The fee also matters in context. Van Hecke, an established Premier League defender, went to Spurs for £52m a month earlier. For Brighton to pay £46m for a 19-year-old who has never started a Premier League game indicates either significant confidence in Vuskovic’s ceiling, a competitive auction, or both. Either way, the price establishes a new benchmark for teenage defenders moving between English clubs and is likely to be referenced in future negotiations.
Where the reporting lines up and where it does not
The Guardian and BBC Sport agree on the central facts: Brighton have signed Vuskovic from Tottenham for £46m, the contract runs for five years, and there is an option for a further year. They agree on the player’s age (19), his nationality (Croatian) and his position (defender). The Guardian adds context that The Guardian frames as “believed to be” a club record, indicating some uncertainty about whether the fee has been formally confirmed by the clubs or merely reported. BBC Sport’s phrasing, “a club record fee of £46m”, is more categorical. Neither outlet publishes details of performance-related add-ons, sell-on clauses, or payment structures, and the exact make-up of the £46m is therefore not verified in the available material.
There is also no published comment from the player, from Brighton’s manager, or from Tottenham’s hierarchy in the excerpts provided. Confirmation of the deal rests on the two reports and on the clubs’ own statements, which are not reproduced in the source material. What is not confirmed includes any agreed loan-back arrangement, the precise structure of the contract option, and whether Tottenham have included a buy-back clause or a sell-on percentage.
Different angles: who wins, who loses
For Brighton, the deal is a statement of intent. Replacing a homegrown Premier League starter with a teenage international at a slightly lower headline price is consistent with the club’s recruitment philosophy, but the £46m outlay is a meaningful step up from the kind of fees they have historically paid for incoming players. If Vuskovic develops as hoped, Brighton will own a centre-back of genuine resale value for years and could in time command a fee similar to or larger than the one they have just paid.
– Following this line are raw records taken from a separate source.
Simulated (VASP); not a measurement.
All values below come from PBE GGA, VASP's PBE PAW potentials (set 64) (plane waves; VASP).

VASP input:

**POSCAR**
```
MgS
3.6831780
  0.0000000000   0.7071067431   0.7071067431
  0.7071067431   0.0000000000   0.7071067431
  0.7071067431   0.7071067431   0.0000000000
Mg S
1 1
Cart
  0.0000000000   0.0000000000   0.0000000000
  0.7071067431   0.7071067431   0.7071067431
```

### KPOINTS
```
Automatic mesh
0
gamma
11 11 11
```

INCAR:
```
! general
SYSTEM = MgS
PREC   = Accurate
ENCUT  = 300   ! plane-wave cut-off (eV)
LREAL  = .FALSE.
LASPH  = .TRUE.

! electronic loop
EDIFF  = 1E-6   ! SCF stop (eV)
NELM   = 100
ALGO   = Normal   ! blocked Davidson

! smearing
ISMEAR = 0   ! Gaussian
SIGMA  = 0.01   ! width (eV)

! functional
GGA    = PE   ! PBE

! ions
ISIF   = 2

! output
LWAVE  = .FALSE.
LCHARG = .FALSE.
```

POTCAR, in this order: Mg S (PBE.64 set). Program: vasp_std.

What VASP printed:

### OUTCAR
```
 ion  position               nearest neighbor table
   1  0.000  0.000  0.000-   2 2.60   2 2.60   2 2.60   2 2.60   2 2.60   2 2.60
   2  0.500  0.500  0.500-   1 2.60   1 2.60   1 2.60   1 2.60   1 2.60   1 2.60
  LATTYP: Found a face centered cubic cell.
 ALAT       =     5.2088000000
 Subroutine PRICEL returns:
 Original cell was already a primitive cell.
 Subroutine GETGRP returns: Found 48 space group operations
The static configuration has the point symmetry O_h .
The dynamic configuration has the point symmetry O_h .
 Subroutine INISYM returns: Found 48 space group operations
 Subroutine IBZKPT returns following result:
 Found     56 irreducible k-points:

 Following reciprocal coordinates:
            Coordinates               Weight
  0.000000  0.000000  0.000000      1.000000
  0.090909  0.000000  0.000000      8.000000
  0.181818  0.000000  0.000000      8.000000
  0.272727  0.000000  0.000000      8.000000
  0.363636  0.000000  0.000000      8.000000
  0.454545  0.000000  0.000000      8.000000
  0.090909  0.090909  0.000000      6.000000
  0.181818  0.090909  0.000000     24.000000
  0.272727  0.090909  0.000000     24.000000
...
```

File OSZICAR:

For Tottenham, the deal crystallises a profit on a player they barely used and frees up both a wage slot and a registration slot in their defensive group. The £98m combined with the van Hecke sale gives Spurs substantial room to manoeuvre, although the same window has seen other Premier League clubs operating at similarly elevated price points — Manchester City’s reported £85m move for Bouaddi being the most striking comparison, given the Guardian notes that signing would lift City’s spending on two midfielders alone to around £200m. That suggests Spurs are operating in a market where every Premier League club with European ambitions is being forced to spend at a level that would have been unthinkable a decade ago.
For Vuskovic himself, the move offers the chance to play regular Premier League football at a club with a track record of improving young defenders, rather than another loan. For Croatia, it keeps a key age-group defender in a top-five European league rather than the German second tier. For the market, it is another data point in a summer in which teenagers are routinely commanding fees once reserved for established internationals.
What to watch next
The first question is squad status. Brighton can register Vuskovic for the new Premier League season, send him back out on loan, or integrate him gradually. Given the fee and the public framing of the deal as a direct replacement for van Hecke, the expectation is that he will be part of the first-team picture, but this is not confirmed in the available reporting.
The second question is what Spurs do with the £46m. The club’s defensive rebuild is only partly complete, and the combined receipts from the van Hecke and Vuskovic sales will be a key financial input into whatever they do next. Watch for Spurs-linked defensive targets and for any further Brighton–Spurs swap-style negotiations in the remainder of the window.
The third question is how the broader market responds. If Brighton can pay £46m for a 19-year-old and immediately command another premium in two or three seasons, the template becomes self-reinforcing. If Vuskovic struggles to adapt to the Premier League, the deal will be cited for years as a cautionary example of an overheated teenage market. Neither outcome is yet visible, which is why the rest of this window, and the early months of the coming season, will be the period in which the true cost of this transfer is established.
Questions & answers
Who is Luka Vuskovic?
He is a 19-year-old Croatia defender who impressed on loan at Hamburg last season and has now signed a five-year contract with Brighton.
How much did Brighton pay for Vuskovic?
Brighton paid Tottenham a reported club-record fee of £46m, a figure described by The Guardian as 'believed to be' the club's record.
Is Vuskovic replacing Jan Paul van Hecke at Brighton?
Yes. The Guardian reports he is 'essentially a replacement' for van Hecke, who joined Tottenham for £52m the previous month.
Sources (2)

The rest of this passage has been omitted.